Follow Amanda Lee Myers on Twitter at https://twitter.com/AmandaLeeAP

Achebe inspired generations of Nigerian writers



LAGOS, Nigeria (AP) Nigerian author Adaobi Tricia Nwaubani was just 10 years old when she first read Chinua Achebe's groundbreaking novel "Things Fall Apart."

She devoured the rich use of Igbo proverbs in his book, which forever changed Africa's portrayal in literature.

That inspiration carried over into the creation of a pivotal character in her debut work, "I Do Not Come to You by Chance," which pulls readers into the dark and greedy world of Nigerian Internet scam artists.

"Like many contemporary Nigerian writers, I grew up on a literary diet that comprised a huge dose of Achebe's works," she said. "My parents were so proud of his accomplishments, and quoted the Igbo proverbs in his books almost as frequently as they quoted Shakespeare."

Achebe's death at the age of 82 was announced Friday by his publisher. His works inspired countless writers around the world, though the literary style of "Things Fall Apart," first published in 1958, particularly transformed the way novelists wrote about Africa.

Adewale Maja-Pearce, a literary critic who succeeded Achebe as the editor of Heinemann's African Writers Series, called him a pioneer whose "contribution is immeasurable."

In breaking with the Eurocentric lens of viewing the continent through the eyes of outsiders, Achebe took readers to a place full of complex characters who told their stories in their own words and style.
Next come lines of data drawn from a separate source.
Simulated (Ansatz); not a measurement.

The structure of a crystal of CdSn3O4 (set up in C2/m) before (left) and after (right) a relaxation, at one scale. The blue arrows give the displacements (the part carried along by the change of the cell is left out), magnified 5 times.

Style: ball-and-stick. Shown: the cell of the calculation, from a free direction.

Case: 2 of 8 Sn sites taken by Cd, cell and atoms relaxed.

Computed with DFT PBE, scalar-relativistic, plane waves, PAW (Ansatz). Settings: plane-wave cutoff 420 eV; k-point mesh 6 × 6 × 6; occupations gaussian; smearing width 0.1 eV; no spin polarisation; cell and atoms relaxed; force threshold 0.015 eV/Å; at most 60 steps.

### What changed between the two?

Achebe once wrote that a major goal "was to challenge stereotypes, myths, and the image of ourselves and our continent."

He resisted the idea that he was the father of modern African literature, recalling a rich and ancient tradition of storytelling on the continent. Still, his influence on younger writers of the late 20th and early 21st century, particularly those from his homeland, was undeniable.

"Achebe's influence has been completely seminal and inspirational, and there are writers that have been called the School of Achebe who have imitated his style," said Chukwuma Azuonye, professor of African and African Diaspora Literatures at the University of Massachusetts in Boston.

A newer crop of successful novelists with ties to Nigeria has broken away from Achebe's mode, Azuonye said, developing their own modernist style of writing that focuses on clashes of cultures and other issues facing Nigerians abroad.

Among those influenced by Achebe was Chimamanda Ngozi Adichie, who won the Orange Prize for Fiction for "Half of a Yellow Sun."

On Friday, she released an elegy she had written for Achebe in the Igbo language.

"Something has happened. Something big has happened. Chinua Achebe is gone. A great writer, a man of great wisdom, a man of good heart," she wrote.

"Who are we going to boast about? Who are we going to take out to the world? Who is going to guide us? A storm has passed! Tears fill my eyes.

"Chinua Achebe, go in peace. It is well with you. Go in peace."

Nigerian novelist Lola Shoneyin, whose works include "The Secret Lives of Baba Segi's Wives," says Achebe's fiction gives her something new each time she reads his work.

"In the last five decades, just about every post-colonial African author, one way or another, has been engaged in a creative call-and-response with Chinua Achebe," she said.

Igoni Barrett, the author of a collection of stories called "From Caves of Rotten Teeth," said Achebe had achieved a "saintly status among Nigerian writers" through his pioneering involvement in the African Writers Series.

"Chinua Achebe was an inspiration to me not only for his singular talent and his dedication to truth in art and life, but also because he had the fortitude to overcome the countless disappointments of the Nigerian state," he said.

One of Senegal's best-known novelists, 66-year-old Boubacar Boris Diop, was in high school when he read "Things Fall Apart." He says that in it, he found "the real Africa."

"I systematically advise young authors to read Chinua Achebe. I've often bought copies of 'Things Fall Apart' and offered them to young writers. It's well written in the sense that it's not written at all. In it, you won't find any great lyrical phrases. That's the great force of this book. It's written in simple language," said Diop.

"He wrote about a continent that is far from perfect, but which at the same time has things within it that fill you with wonder."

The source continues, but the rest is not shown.